For every Southern boy fourteen years old, not once but whenever he wants it, there is the instant when it’s still not yet two o’clock on that July afternoon in 1863, the brigades are in position behind the rail fence, the guns are laid and ready in the woods and the furled flags are already loosened to break out and Pickett himself with his long oiled ringlets and his hat in one hand probably and his sword in the other looking up the hill waiting for Longstreet to give the word and it’s all in the balance, it hasn’t happened yet, it hasn’t even begun yet, it not only hasn’t begun yet but there is still time for it not to begin against that position and those circumstances which made more men than Garnett and Kemper and Armistead and Wilcox look grave yet it’s going to begin, we all know that, we have come too far with too much at stake and that moment doesn’t need even a fourteen-year-old boy to think This time. Maybe this time with all this much to lose and all this much to gain: Pennsylvania, Maryland, the world, the golden dome of Washington itself to crown with desperate and unbelievable victory the desperate gamble, the cast made two years ago….

Colonel William C. Oates

Colonel William C. Oates

What if Robert E. Lee and his troops had won Gettysburg? It probably would not have happened with Pickett’s charge. Indeed, Pickett’s Charge probably would not have even taken place. The battle would have been won the day before and we’d all be familiar with a lesser known Confederate officer, William C. Oates of the 15th Alabama infantry. If Oates and the other troops of General John Bell Hood had overwhelmed Colonel Joshua Lawrence Chamberlain’s 20th Maine infantry, they would have rolled up the Federal left and would have probably forced General George Meade and his army to retreat towards Washington, D.C. This could have heralded the beginning of the end, culminating in a Confederate victory in the war.

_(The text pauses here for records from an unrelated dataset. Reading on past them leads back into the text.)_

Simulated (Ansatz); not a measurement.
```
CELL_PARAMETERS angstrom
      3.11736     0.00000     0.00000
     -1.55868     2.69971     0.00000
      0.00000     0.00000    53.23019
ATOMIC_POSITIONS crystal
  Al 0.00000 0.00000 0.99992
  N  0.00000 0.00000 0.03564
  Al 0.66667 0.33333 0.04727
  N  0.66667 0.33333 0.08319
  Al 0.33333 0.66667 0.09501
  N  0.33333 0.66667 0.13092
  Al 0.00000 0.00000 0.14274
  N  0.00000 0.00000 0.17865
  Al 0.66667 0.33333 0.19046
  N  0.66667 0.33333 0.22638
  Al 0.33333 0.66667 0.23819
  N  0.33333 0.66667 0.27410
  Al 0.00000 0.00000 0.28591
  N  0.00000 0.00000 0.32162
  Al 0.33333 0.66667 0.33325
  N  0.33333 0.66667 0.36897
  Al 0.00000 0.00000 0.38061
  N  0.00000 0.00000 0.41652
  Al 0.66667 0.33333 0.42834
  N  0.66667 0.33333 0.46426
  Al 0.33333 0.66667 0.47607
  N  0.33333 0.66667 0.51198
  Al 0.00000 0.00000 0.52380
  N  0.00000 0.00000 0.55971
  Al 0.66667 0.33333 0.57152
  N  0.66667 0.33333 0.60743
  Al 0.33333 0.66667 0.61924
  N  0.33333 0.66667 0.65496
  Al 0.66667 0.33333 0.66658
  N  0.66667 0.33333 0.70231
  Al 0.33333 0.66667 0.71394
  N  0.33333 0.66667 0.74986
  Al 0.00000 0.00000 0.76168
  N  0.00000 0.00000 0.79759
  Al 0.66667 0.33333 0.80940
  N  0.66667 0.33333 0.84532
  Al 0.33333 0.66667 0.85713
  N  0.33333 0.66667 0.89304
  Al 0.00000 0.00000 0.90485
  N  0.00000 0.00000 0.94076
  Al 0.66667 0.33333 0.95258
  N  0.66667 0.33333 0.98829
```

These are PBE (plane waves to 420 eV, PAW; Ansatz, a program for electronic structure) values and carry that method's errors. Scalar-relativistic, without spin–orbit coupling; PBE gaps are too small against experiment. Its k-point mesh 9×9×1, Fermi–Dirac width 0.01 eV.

What would have happened? I used to think that if the South had won, slavery would eventually die out and through negotiations, we’d be one nation again. However, historians seem to think differently. Historians, at least the ones drawn upon in The Butterfly Effect by Andy Andrews, seem to think that the continent of North America would more closely resemble Europe than present day North America. The implications being that instead of one United States of America, there would be several countries within those boundaries. At the time of the Civil War there were rumblings from several factions within the USA of secession. The unnamed historians go on to speculate that there would not have been a nation strong enough to stand up to Nazi Germany and Japan at the same time. This is all speculation, but it’s not new speculation.

In Ordeal by Fire: The Civil War and Reconstruction by James McPherson, we read these two quotes from Union soldiers on why they enlisted…

‘If the Unionist let the South secede, the West might want to follow and this country would be as bad as the German states…There would have to be another form of constitution wrote and after it was written who would obey it?’


‘Admit the right of the seceding states to break up the Union at pleasure…and how long will it be before the new confederacies created by the first disruption shall be resolved into still smaller fragments and the continent become a vast theater of civil war, military license, anarchy, and despotism? Better settle it at whatever cost and settle it forever.’

Little wonder that we consider Abraham Lincoln to be our greatest president—if these men, raw recruits in the Union army, could see this looming on the horizon if the South was allowed to secede, then certainly the President of the United States, by all estimation a brilliant man, could see it too.

This week we will commemorate the 237th anniversary of the signing of the Declaration of Independence and the 150th anniversary of the battle of Gettysburg. I think that, as we commemorate these events, we should keep in mind the man who would not compromise on the Union. We have Abraham Lincoln to thank for our nation as it is today.